Well I was asking what the guys here think the market thinks is the best/safest blue chip, basically. The reason is I want cheap puts, so I want sentiment to be that the stocks in question are very unlikely to go down. This was step 1 of my research, gathering suggestions on stocks that will have very high market sentiment. Step 2 is to check out their balance sheets and 10Ks and the cost to buy puts. Step 3 is deciding if that price makes sense for my needs.

Like 50 trades over four years or so. Most of them are buy and hold for a while, so it’s going to take me a while to get a large sample size.

Yeah I’m not using leverage, though. Is there a resource where I can plug in my portfolio and see my risk-adjusted returns? My thought would be this would be nearly impossible to accurately calculate.

No, but there are two points I can make here.

  1. Small cap value stocks have higher expected returns because they are exposed to additional risk factors that the market compensates for by discounting their earnings and assets more than companies that are larger and growth oriented.

  2. Holding only a handful of stocks exposes you to uncompensated idiosyncratic risk.

How many times have you seen a total idiot poker player ahead after 50 hands?

I’m not questioning your ability to win here, just your confidence in it.

On #2 I’m currently holding 14 stocks. They’re reasonably well diversified by sector and country.

I believe Buffett actually advises using as few as two or three if you can find really good ones, and Graham was advocating for more like 15-30 if possible.

One of the trade offs for being less diversified and being in small caps is that I theoretically have less exposure to panic sell-offs.

But at the end of the day I think the main difference is that I don’t agree on #1 in that I think some of them are discounted way too much. When I see a company with a decade of good earnings growth and a pile of cash and a book value near the price it’s trading at, that doesn’t strike me as more risky than bigger companies.

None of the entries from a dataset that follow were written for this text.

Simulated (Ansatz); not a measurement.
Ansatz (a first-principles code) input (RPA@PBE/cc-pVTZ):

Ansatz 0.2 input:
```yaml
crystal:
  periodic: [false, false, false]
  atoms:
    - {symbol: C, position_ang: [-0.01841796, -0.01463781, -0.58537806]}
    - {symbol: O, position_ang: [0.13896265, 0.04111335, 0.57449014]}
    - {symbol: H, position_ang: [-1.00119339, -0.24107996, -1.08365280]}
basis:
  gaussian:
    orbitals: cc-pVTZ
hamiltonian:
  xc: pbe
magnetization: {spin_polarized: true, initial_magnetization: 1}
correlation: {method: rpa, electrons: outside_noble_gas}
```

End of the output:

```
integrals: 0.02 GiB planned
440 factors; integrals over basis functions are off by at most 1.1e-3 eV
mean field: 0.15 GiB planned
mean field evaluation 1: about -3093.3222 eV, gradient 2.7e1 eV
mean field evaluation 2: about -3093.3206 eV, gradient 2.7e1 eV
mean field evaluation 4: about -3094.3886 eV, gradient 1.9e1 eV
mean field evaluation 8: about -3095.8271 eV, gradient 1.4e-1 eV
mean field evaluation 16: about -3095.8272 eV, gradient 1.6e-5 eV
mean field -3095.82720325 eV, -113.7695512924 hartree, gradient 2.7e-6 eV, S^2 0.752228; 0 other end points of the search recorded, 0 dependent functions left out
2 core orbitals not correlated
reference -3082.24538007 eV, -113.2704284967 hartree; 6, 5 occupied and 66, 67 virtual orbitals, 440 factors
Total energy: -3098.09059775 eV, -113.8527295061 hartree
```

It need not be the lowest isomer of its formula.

All the time, of course. But if we’re making that analogy, then it should be 50 VPIPed hands right? I’ve researched and passed on several hundred stocks. It doesn’t change your original point, just moves me a little farther along in the process of getting to a significant sample.

I mean I’ve said over and over that it’s very possible, if not likely, that I can’t beat the market. I don’t think I’m super over confident. But like there’s a difference between watching someone VPIP 50 hands in a row and play their hands horribly and be ahead, and watching someone VPIP 50 hands over 8 hours and show a thought process and some skills and be ahead, right?

Maybe I fall somewhere in between those two examples, there are people here who think my process is silly of course, but I think some of this can be somewhat simple.

There are also external events that can raise or lower my confidence. For example, while he obviously has a shit ton more information available to him and likely some inside info, it felt good to hear that Warren Buffett was personally making the same merger arb play I’ve been making at approximately the same time I made it. If Buffett went out the other day and said, “We had X shares in ATVI but we sold them because we think there’s a high risk this deal doesn’t go through,” I’d have been like “Oh shit, maybe I fucked up, maybe I better bail on that play and not do any merger arb anymore.”

The same concept applies to poker in trying to draw conclusions before hitting a big sample.

Should be fine, a lot of foreigners hold US Treasury bonds.